RED Yesterday, PetaPixel broke the news that Nikon paid what appears to be a pittance for RED Cinema: just $85 million. Looking at the industry’s past acquisitions, we can better contextualize this number. For starters, camera companies don’t buy other camera companies very often, which is why it was such a surprise to hear that Nikon had purchased RED to begin with. The first one that stood out was Sony’s acquisition of Konica Minolta in 2006. However, that sentence alone is a bit misleading, as Sony didn’t outright buy Konica Minolta or even acquire one whole division. Rather, it picked and chose parts that it swapped in exchange for shares and other compensation. Additionally, Sony famously obfuscates its financials, further complicating things. As a side note, apparently Konica Minolta didn’t want to exit the photo industry but was instead looking to partner with Sony. Sony refused this arrangement and said it would either take the assets or leave Konica Minolta to its own devices. It caved, sold assets to Sony, and then exited the photography business in September 2006. But from FY2006 to FY2007, Konica Minolta reported a loss of 29.9 billion yen ($192 million) in its imaging business operations, “as a result of the process of shrinking and exiting this business.” Additionally, “during the interim period, we reported a decline in sales of ¥29.9 billion accompanying the full termination of this business.” It’s not really possible to conclude much from that, but it does provide a sense of what the revenue for Konica Minolta’s imaging business was right before it was sold, but the division was clearly not healthy. As for Konica Minolta, Sony never had a press release about the purchase of certain assets, and Konica Minolta just published a couple of public statements with no financials included.

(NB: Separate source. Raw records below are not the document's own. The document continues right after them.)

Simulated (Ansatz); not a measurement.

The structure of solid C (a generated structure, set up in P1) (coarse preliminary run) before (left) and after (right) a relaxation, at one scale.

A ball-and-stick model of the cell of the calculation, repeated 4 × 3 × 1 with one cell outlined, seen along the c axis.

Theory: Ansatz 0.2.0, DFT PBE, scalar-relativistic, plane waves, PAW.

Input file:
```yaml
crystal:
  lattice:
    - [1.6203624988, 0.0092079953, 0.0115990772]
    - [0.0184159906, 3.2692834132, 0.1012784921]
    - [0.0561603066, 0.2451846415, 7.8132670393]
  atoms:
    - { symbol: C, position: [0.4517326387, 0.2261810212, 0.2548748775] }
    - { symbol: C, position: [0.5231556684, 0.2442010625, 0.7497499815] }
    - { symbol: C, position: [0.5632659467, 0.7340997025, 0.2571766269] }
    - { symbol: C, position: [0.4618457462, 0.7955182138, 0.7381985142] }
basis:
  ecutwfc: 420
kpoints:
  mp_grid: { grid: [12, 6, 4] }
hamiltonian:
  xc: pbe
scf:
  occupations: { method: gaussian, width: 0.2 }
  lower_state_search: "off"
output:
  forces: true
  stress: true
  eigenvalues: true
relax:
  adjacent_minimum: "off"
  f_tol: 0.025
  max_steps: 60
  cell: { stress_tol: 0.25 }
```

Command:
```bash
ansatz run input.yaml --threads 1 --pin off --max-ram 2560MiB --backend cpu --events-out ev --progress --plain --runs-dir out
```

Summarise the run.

In summary, it’s hard to say if Sony paid less or more for the assets of Konica Minolta than Nikon paid for RED. RED So that isn’t very helpful, but a more recent acquisition is far more telling: Japan Industrial Partners’ (JIP) acquisition of the Olympus imaging division, now known as OM System. OM System was created and the transfer of shares finalized in 2021 and in none of the publicly-facing documentation that came as part of the showed the actual value that JIP paid. However, in the financial documents published by Olympus later that financial year, the company states the cost of its “divestiture of the imaging business” as 44.7 billion yen, or about $286.9 million (in today’s exchange rate; it would have been higher in 2021). While it is not a one-to-one comparison since we aren’t sure if that’s what JIP ended up paying, it is far more telling than what we got out of Sony’s purchase of Konica Minolta since it puts a price on the divestiture, not just decreased sales. It has been argued that perhaps RED was not doing well, leading to the very low sales price and if that’s the case, the comparison to OM System still holds, as Olympus divested from cameras specifically because it said its imaging business wasn’t healthy. Even if you were to argue that lenses are half of OM System’s business (which is likely a high estimate), its camera division alone would have then been worth $143.5 million — still a lot more than what Nikon paid for RED. Here are some other numbers worth considering: Sony bought an AMD chip plant in 1990 for $55 million. It bought another chip plant, Renesas, in 2014 for $72 million. Sony also bought Toshiba’s image sensor business in 2015 for $155 million and bought Altair Semiconductor in 2016 for $212 million. Adding to its infinity gauntlet of businesses, Sony also bought a Toshiba image sensor chip plant in 2011 for $648 million. Sony also bought an 11.46% stake in Olympus in 2012 for $600 million, although it no longer owns those shares. 500px sold in 2018 for $17 million. Adobe tried to buy Figma for $20 billion, but that failed — but not because Adobe wouldn’t have paid it. So No, It’s Not Very Much If it doesn’t sound like RED Cinema sold for much, that’s because it did not — at least not compared to what we know about the value of similar businesses. So why was it so low?
We don’t know what kind of debt Nikon absorbed with its acquisition of RED and if there is a lot, that could have been a major reason why RED didn’t ask for much cash up front. It’s possible that RED’s business was extremely unhealthy and it was desperate to find a buyer and took the only offer on the table. It’s also possible that RED was financially fine, but was looking for a partner, found one in Nikon, and decided to take a low offer so that there would be enough cash to support future growth of the brand under combined ownership. From left to right: Tommy Rios, RED Co-CEO; Sean McHugh, RED Co-COO; Keiji Oishi, RED CEO; Hiroyuki Ikegami, Executive VP and General Manager, Nikon Imaging Business Unit; Jeff Goodman, RED VP, Product Management Many of RED’s executives have kept leadership roles, so that would affect purchase price — albeit probably not by much. But Nikon seemingly did buy everything and everyone which can keep a purchase price down or boost it up, depending on whether RED was profitable or not — which we don’t know. Whatever the case, Nikon is extremely excited about its new asset — that much was clear from the in-person interviews I had with them last month. They’re fired up and we can be certain to see the fruits of this partnership start to ripen within the next few years.